Open empty Colab notebook →

* =============================================================================
* CHAPTER 14 CHEAT SHEET: Regression with Indicator Variables
* =============================================================================

* --- Setup ---
clear all                                // start with a clean workspace
set more off                             // do not pause output for long results

* =============================================================================
* STEP 1: Load data directly from a URL
* =============================================================================
* use loads a Stata .dta file; "clear" drops any data already in memory
* 872 full-time workers aged 25-65
use "https://raw.githubusercontent.com/quarcs-lab/data-open/master/AED/AED_EARNINGS_COMPLETE.DTA", clear

describe                                 // list all variables, types, and labels
display "Observations: " _N              // _N is Stata's built-in observation count

* =============================================================================
* STEP 2: Descriptive statistics — compare earnings by gender
* =============================================================================
* Indicator variable: gender = 1 (female), gender = 0 (male)
* tabulate with summarize gives group means in one command
tabulate gender, summarize(earnings)

// Alternatively, compare means explicitly
summarize earnings if gender == 0        // male mean
local mean_male = r(mean)
summarize earnings if gender == 1        // female mean
local mean_female = r(mean)
display "Difference (F - M): " `mean_female' - `mean_male'

* =============================================================================
* STEP 3: Regression on a single indicator — equivalent to difference in means
* =============================================================================
* The intercept = mean for d=0 (males); the gender coefficient = mean difference
* IMPORTANT: vce(robust) uses heteroscedasticity-robust standard errors (HC1)
regress earnings gender, vce(robust)

// After regress, Stata stores coefficients in e(b) and R-squared in e(r2)
display "Raw gender gap: " _b[gender]
display "R-squared:      " e(r2)

* =============================================================================
* STEP 4: Add controls and interaction — how the gap changes
* =============================================================================
* Adding education as a control measures the gap AFTER accounting for education
regress earnings gender education, vce(robust)
estimates store model2                   // store results for later comparison

* Adding gender×education interaction allows returns to education to differ
* c.education#i.gender creates the interaction term
regress earnings gender education genderbyeduc, vce(robust)
estimates store model3

* Full model with additional controls
regress earnings gender education genderbyeduc age hours, vce(robust)
estimates store model4

// Compare how the gender coefficient evolves across models
// esttab produces a side-by-side comparison table (requires estout package)
// ssc install estout                    // install once if needed
// esttab model2 model3 model4, se r2

* =============================================================================
* STEP 5: Scatter plot — visualize separate regression lines by gender
* =============================================================================
* Non-parallel lines indicate different slopes = interaction term is needed
* twoway plots scatter points with linear fits for each group
twoway (scatter earnings education if gender == 0,               ///
            mcolor(blue%30) msize(small))                        ///
       (scatter earnings education if gender == 1,               ///
            mcolor(red%30) msize(small))                         ///
       (lfit earnings education if gender == 0,                  ///
            lcolor(blue) lwidth(medthick))                       ///
       (lfit earnings education if gender == 1,                  ///
            lcolor(red) lwidth(medthick)),                       ///
    xtitle("Years of Education")                                 ///
    ytitle("Earnings ($)")                                       ///
    title("Earnings vs Education by Gender")                     ///
    legend(order(1 "Male" 2 "Female" 3 "Male fit" 4 "Female fit"))

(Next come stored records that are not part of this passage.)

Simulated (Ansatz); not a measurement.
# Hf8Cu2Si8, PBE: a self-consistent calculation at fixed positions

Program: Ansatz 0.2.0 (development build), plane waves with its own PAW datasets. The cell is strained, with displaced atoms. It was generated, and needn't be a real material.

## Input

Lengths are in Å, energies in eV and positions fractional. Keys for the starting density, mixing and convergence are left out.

* =============================================================================
* STEP 6: Sets of indicators — worker type and the dummy variable trap
* =============================================================================
* Three mutually exclusive categories: dself, dprivate, dgovt (sum to 1)
* Drop one (dprivate = base) to avoid perfect multicollinearity
regress earnings dself dgovt education age, vce(robust)

display "Base category: Private sector"
display "Self-employed vs Private: " _b[dself]
display "Government vs Private:   " _b[dgovt]
display "R-squared: " e(r2)

// Change the base category to see how coefficients shift
// but predicted means stay the same
regress earnings dprivate dgovt education age, vce(robust)
display "Base category: Self-employed"

* =============================================================================
* STEP 7: ANOVA — test if earnings differ across worker types
* =============================================================================
* Regression on mutually exclusive indicators = analysis of variance (ANOVA)
* oneway performs a one-way ANOVA F-test across groups

// Create a single categorical variable for worker type
gen worker_type = 1 if dself == 1
replace worker_type = 2 if dprivate == 1
replace worker_type = 3 if dgovt == 1
label define wtype 1 "Self-employed" 2 "Private" 3 "Government"
label values worker_type wtype

// One-way ANOVA: test if earnings differ across worker types
oneway earnings worker_type

// Group means with counts
tabulate worker_type, summarize(earnings)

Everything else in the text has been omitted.